Hoi An, a sunny little haven of yellow stucco houses and palm trees, sleepy restaurants and narrow streets, was paradise after the endless noise, stench, construction, and clouds of Saigon to the South. The town center had few enough roads that we were able to master them, more or less, on the first day. It helped that our hotel hostess gave us a small map — quaintly titled “Hoi An Vestiges of Interest — identifying the town’s historical sites and labeling its streets. These were organized along a placid green river bordered by a quiet lane, convenient both for strolling and for orienting. Best of all, the river led right to the nearby sea — and there was a tropical beach a short bike ride away. We went to the beach every afternoon; the mornings we reserved for exploring the town.
“You wantake pishah?”
The tiny old lady, from whom I’d just bought a bag of cut pineapple, was actually posing for me at a Hoi An street corner. She had the conical hat, the brightly patterned pajama suit, the socks and flip-flops on her feet. On her left shoulder she balanced a set of the scale-like market baskets we saw everywhere: whole pineapples in one, cut pineapples and tiny green bananas in the other. Hoi An is, you see, a tourist town.

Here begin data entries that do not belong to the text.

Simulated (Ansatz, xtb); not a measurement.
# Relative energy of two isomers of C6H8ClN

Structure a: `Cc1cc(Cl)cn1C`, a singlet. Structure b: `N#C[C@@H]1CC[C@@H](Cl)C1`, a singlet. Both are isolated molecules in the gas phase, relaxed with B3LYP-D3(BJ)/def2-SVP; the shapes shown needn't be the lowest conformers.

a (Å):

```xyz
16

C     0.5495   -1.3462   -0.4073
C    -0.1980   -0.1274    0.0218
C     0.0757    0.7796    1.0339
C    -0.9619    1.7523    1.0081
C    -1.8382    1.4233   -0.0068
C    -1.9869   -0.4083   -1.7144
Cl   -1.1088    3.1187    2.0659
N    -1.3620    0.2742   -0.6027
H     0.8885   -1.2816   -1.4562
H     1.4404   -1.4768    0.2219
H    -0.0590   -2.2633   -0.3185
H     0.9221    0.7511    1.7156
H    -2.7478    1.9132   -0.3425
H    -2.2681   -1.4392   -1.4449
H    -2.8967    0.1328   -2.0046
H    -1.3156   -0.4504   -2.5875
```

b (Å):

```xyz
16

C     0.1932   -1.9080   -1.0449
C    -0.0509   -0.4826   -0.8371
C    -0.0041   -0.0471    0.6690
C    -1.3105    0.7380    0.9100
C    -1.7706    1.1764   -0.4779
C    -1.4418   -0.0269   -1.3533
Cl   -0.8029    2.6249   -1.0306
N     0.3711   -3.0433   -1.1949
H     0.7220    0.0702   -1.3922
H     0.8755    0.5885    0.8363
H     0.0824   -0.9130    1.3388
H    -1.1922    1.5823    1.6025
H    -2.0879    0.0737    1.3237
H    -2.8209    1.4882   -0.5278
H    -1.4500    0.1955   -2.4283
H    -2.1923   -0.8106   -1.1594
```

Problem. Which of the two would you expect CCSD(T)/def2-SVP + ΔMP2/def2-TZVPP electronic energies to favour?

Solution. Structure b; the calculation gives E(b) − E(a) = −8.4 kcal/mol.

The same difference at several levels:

I didn’t have my camera, but shruggingly indicated to Dave that yes, he should take a picture. I’d spent three days in Saigon unsuccessfully trying to catch shots of Vietnamese women in socks and sandals. It was supposed to be a sort of joke for people at home: “See? Your dorky dad would be fashionable here.” Dave got out his iPhone. Smile, snap. The lady tried to push bananas into our hands, but we stood our ground and continued walking.
Is it okay to enjoy a town that relies on tourism to keep it alive? Were we skirting some sort of authenticity by staying in a town where the locals had learned to see themselves as novelties, versus an anonymous village where we wouldn’t have encountered another white face? Is there some sort of morality to traveling roughly and unconventionally, or is the urge to do so as common as Western faces in Hoi An? It’s a question that recurred throughout the trip, one that Dave often detected in my tone, one that he tried to put out of my mind so I would remember to take pleasure in our journey.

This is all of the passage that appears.